Friday, September 13, 2013

Fulbright Alumna at Lincoln Center Theater Directors Lab--From Page to Stage

In our continued series profiling +Fulbright Program alumni, today we feature a post by Aiste Ptakauske who traveled this summer to the New York City to spend a month at the +Lincoln Center Theater Directors Lab. Here is her essay about the experience.


The summer of 2013 was the nineteenth summer in a row when the Lincoln Center Theater (LCT) gathered directors from all over the world into an LCT Directors Lab. For three weeks the LCT Directors Lab provided its participants with a truly lab-like environment where theater-makers experimented with their processes and ideas in hope to discover newer, better, fresher, and more exciting ways to create theater. All experiments were geared in one direction: from Page to Stage. 
How do we direct contemporary plays for contemporary audiences?
What should be the relationship between the playwright and the director in the room?
What are the processes of developing new plays? 
Coming to the Lab, we all thought we’d find answers to these questions. But these questions appeared to be just the tip of a much larger and harder iceberg…

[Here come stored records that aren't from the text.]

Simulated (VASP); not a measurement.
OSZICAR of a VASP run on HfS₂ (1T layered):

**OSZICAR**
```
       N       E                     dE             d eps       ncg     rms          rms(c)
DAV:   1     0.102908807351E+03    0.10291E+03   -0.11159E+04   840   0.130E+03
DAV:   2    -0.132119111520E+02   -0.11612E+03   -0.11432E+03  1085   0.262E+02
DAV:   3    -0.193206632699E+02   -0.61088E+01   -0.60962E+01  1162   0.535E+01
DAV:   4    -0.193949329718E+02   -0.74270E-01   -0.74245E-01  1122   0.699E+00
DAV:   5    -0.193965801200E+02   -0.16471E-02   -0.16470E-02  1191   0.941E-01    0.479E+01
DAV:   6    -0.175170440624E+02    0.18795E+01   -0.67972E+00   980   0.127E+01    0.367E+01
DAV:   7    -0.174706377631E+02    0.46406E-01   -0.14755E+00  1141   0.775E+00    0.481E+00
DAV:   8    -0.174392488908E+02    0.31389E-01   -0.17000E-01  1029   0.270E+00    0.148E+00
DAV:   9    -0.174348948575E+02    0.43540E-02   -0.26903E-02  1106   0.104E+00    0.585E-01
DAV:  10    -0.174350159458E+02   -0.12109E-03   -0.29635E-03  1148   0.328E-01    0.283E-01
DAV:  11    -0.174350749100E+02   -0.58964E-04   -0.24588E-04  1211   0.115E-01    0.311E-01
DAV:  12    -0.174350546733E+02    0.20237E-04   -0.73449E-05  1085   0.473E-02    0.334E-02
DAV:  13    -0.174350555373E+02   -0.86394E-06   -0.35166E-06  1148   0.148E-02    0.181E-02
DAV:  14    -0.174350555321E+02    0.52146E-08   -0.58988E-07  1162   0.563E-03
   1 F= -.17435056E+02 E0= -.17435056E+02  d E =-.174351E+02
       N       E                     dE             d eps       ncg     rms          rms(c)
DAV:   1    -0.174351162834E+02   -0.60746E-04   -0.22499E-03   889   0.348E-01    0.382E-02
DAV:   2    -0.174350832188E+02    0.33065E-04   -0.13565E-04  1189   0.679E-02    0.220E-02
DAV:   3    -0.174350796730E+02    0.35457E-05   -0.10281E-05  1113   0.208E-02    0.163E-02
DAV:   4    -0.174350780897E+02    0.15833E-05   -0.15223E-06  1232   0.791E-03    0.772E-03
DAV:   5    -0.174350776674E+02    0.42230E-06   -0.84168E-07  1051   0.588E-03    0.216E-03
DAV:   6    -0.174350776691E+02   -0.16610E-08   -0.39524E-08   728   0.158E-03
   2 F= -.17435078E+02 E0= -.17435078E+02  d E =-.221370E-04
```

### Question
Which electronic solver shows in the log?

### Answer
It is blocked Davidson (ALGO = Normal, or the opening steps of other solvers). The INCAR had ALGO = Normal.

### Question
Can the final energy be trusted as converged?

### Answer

‘Is it true that three basic human instincts are food, sex, and the urge to re-write somebody else’s play?’, asked +Anne Cattaneo, the Director of the LCT Directors Lab, in her welcome address to the Lab participants. ‘Isn’t it funny that so many people know how to re-write a play and so few know how to write one?’, echoed her John Guare, the acclaimed author of Six Degrees of Separation, in a round-table discussion with Edward Albee. John Guare and Edward Albee created a unique phenomenon in the American theater. When Edward Albee’s ‘Who’s Afraid of Virginia Woolf?’ hit the Broadway stage, critics called it ‘a play for dirty-minded women’. 

‘Which actually was a good thing!’, Edward Albee childishly chuckled remembering this review. That play (maybe, indeed, with a little bit of help from the review in question) made a lot of money that Edward Albee invested in a theater. ‘I just wanted to put on plays that I wanted to see and thought other people should see’,  he explained. That theater became a stepping-stone for an entire new generation of American playwrights (including the aforementioned John Guare). 

‘Can we imagine anyone doing the same thing now: investing their money in a theater, in their professional community?’, wondered Anne Cattaneo. There were as many answers to this question as there were directors in the Lab: 72 opinions from 27 countries, to be exact. And every answer was met with a dozen of new questions. That turned out to be a rule of the Lab: the number of questions asked always exceeded the number of answers given. Which actually was a good thing! In the contemporary society theater makers (and artists in general) are pressured too much by the demand to give answers. Theaters want to know how much the production will cost. Financiers want to know how fast they are getting their investment back. Grant giving bodies want to know how many people will see the play and how deeply they will be affected. Everyone wants to know what’s the most efficient process to achieve the best results. In our result-oriented times we’re so busy giving answers that we forget to ask ourselves a very important question: ‘Why am I doing this?’ 

By the end of the LCT Directors Lab I came to realize that this was the only question that ever mattered. To me, the answer to it was fairly obvious: we do what we do because we care. Whether it’s a war in Syria, genocide in Rwanda, racial discrimination in the States or brain drain in Lithuania, we cannot just sit back and watch. We want to know why, how, what the hell… It was so refreshing to have a space such as the Lincoln Center Theater Directors Lab where these questions could be asked without any pressure to give answers, with a premeditated understanding that answers to such questions may never be found. 

‘Clarity is overrated’, Sarah Ruhl explained her policy of giving answers. ‘Creativity is magic. Don’t examine it too closely’ was Edward Albee’s advice on a completely different occasion and to a completely different audience. This magic idiosyncracy of two great minds of contemporary American theater made me think: in Lithuania we seem to be obsessed with looking for the best recipes (maybe that explains the inconceivable popularity of cook books) in all spheres of our lives (How to write a perfect play? How to make a perfect movie? How to define a perfect family? How to elect a perfect Parliament? How to create a perfect state?) while in reality no matter what we do – direct a play, raise a family, run a state – to do it well, we only need each other. So that was my big discovery at the LCT Directors Lab: nothing I do in theater or in life will ever work or matter unless I always bear in mind who I’m doing it with and whom I’m doing it for.